Social media bears a huge responsibility - it makes possible the propagation of outrageous charges, without accusers being identified or needing to justify themselves, far less of the laws of slander or libel being invoked.
Some years ago, I received a letter from a man with whom I was at Charterhouse School, then serving a prison sentence for sexual offences. ‘How would you feel,’ he asked, ‘if I now falsely accused you of having assaulted me behind the bike sheds at Charterhouse?’
I responded with a flippancy I would not dare employ today, saying it was implausible, because at 15 I was irredeemably unattractive to both sexes.
Now, I find it frighteningly possible that, when public passions run so high and online malevolence is so easy to vent, someone could lay sexual allegations against me at the touch of a button. I am no more nor less guilty than Edwin Bramall.
Since my former schoolfellow was convicted in a court, I had little doubt that (though I regretted it, because I liked him) he was guilty as charged.
But Welsh Assembly member Carl Sargeant was never charged with anything; nor was the BBC’s Mark Lawson, nor the late Edward Heath.
In among the undoubtedly valid allegations of sexual harassment being made against some politicians, we may be certain there are also monstrous fabrications. On another front, the Russians - supreme online saboteurs of justice and democracy - are playing the fake news game in the Baltic states, which they aim to destabilise.
Putin’s trolls have spread rumours that the named commanding officer of one Western troop contingent is having an adulterous affair with a Latvian; of another colonel, that he is betraying his wife with a Lithuanian.
This may sound comic: but think of the effect on the morale of soldiers in the region if the Russians succeed in their sophisticated efforts to wreck these officers’ marriages.
Social media already undermines democratic debate on both sides of the Atlantic with a diet of fake news which far too many people swallow.
Now, unsourced allegations threaten also to overwhelm decent values. I am dismayed by the number of supposedly educated people I meet, still determined to believe Edward Heath guilty of sexual offences, tittering ‘no smoke without fire’. But there often is.

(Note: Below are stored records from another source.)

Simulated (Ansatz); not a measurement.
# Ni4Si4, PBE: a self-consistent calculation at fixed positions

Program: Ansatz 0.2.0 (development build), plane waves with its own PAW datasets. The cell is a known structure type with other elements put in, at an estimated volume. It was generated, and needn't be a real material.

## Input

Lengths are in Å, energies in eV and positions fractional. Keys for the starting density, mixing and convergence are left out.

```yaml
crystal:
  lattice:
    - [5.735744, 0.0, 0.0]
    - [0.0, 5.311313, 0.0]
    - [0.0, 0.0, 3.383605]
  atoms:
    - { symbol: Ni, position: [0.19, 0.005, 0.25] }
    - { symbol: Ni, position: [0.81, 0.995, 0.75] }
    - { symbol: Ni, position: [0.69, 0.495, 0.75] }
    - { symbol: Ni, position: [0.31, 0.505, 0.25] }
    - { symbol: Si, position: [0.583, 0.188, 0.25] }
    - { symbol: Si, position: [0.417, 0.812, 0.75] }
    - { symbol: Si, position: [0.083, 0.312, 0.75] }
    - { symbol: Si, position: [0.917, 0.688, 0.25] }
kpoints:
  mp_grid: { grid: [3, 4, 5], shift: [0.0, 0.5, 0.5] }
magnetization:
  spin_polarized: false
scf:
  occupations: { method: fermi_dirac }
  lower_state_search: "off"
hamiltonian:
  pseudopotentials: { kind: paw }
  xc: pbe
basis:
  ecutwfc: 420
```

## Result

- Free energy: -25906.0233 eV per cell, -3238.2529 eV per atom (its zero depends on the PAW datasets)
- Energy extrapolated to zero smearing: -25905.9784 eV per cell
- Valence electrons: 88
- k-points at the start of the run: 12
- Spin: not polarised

As a newspaper editor for 16 years, I can testify that a great many delicious, salacious rumours about public figures are absolutely unfounded.
Most people, whether famous or obscure, live rather more respectable lives than gossip-mongers would like us to believe. Our parliament, like other legislatures around the world, is sooner or later going to have to grasp the infinitely prickly nettle of taming social media, imposing regulation which must include a requirement to disclose the identities of libellers and slanderers.
Anger increases rather than diminishes with time towards Sir Brian Leveson, the foolish judge who produced a 2012 report condemning Press excesses while making no recommendations to regulate social media or non-newspaper websites. He concluded that: ‘People will not assume that what they read on the internet is trustworthy.’
Some of us said then that, however deplorable some newspapers’ behaviour - phone-hacking and suchlike - it was absurd to deploy a sledgehammer against print media while blithely ignoring the vastly more frightening threat posed by Twitter, Facebook and their kin.
The RAND corporation, one of the US’s foremost think-tanks, recently spoke of Russia using social media to deliver ‘a firehose of falsehood’, and it was not wrong. Let me end where I started. Welsh Cabinet minister Carl Sargeant may be shown to have behaved badly towards women. It should nonetheless be a source of shame to the rest of us, British society, that he was driven to kill himself without any specific charge, let alone a criminal indictment, being laid.
His family say he was ‘denied natural justice’, and they are right. The influence of social media upon us all is certainly malign, arguably evil.
Unless we recognise the new lynch mob for what it is - and find a way to cage it - this electronic wild beast will devour values that are indispensable to any civilised society, fairness and trust foremost among them.
Carl Sargeant (pictured), 49, had told friends that, since the nature of the charges had not been disclosed to him, he felt unable to offer any defence.